06/05/2007 08:12:25 AM · #2
usually pics lose a bit of sharpness when resized... i usually use unsharp mask to bring it back... how did you resize it? did you change the dpi or the pixel dimensions?
06/05/2007 08:15:00 AM · #3
check out this tutorial.

Welcome and have fun with digital photography - you will never stop learning :)
06/05/2007 09:54:45 AM · #4
You don't have to lose sharpness when you resize. You *will* lose some of the fine detail, of course, because the size is being reduced so much. The key to retaining sharpness when resizing is the algorithm you use. If yoiu are editing with Photoshop, try setting it to "bicubic sharper" in the resize dialog, and resizing in either one or two steps.
06/05/2007 06:53:20 PM · #5
Dude, it does the samething to me! And the loser part to it is, I don't have any money to spend on $600.00 photoshop! Just what comes with the pc. If you find anyway to fix it, thats free, please let me know!!
06/05/2007 07:01:05 PM · #6
Normally, sharpening is applied AFTER resizing the image. Perhaps you sharpened before resizing.
06/05/2007 07:22:38 PM · #7
Originally posted by MightyTimBob:

Dude, it does the samething to me! And the loser part to it is, I don't have any money to spend on $600.00 photoshop! Just what comes with the pc. If you find anyway to fix it, thats free, please let me know!!

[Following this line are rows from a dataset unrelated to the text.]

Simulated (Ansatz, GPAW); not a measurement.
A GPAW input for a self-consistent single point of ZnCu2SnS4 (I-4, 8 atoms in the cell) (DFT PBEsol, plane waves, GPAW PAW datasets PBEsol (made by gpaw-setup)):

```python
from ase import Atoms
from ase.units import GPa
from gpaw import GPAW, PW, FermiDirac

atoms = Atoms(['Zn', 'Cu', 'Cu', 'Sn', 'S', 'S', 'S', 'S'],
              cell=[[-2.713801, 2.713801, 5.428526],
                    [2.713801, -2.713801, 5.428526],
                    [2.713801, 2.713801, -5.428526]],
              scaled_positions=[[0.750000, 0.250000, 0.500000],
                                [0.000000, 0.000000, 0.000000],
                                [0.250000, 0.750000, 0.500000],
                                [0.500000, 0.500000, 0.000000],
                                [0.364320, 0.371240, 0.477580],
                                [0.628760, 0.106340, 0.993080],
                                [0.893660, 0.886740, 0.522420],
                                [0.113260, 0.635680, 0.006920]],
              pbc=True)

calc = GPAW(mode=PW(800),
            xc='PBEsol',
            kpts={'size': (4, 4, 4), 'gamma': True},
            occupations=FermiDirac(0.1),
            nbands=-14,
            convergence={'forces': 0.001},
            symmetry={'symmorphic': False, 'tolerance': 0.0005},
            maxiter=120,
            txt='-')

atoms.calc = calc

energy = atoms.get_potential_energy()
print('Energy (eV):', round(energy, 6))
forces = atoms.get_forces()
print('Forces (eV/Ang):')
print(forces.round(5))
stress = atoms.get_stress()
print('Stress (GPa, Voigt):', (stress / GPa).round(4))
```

Download the GIMP. It's free, and has a perfectly viable USM tool. It's not photoshop for sure, but it also has a bunch of other entirely useful functions.

www.gimp.org
06/05/2007 07:55:22 PM · #8
Indeed, as Samposted, there are capable, free options for editing. I'm not sure what resampling algorithms the GIMP offers, it's been a while since I used it.

Message edited by author 2007-06-05 21:14:35.
06/05/2007 09:10:00 PM · #9
It's not free, but it is significantly cheaper than PS, but paintshop does a fair job of resizing. As with photoshop, use the bicubic, not bilinear (I learned the hard way).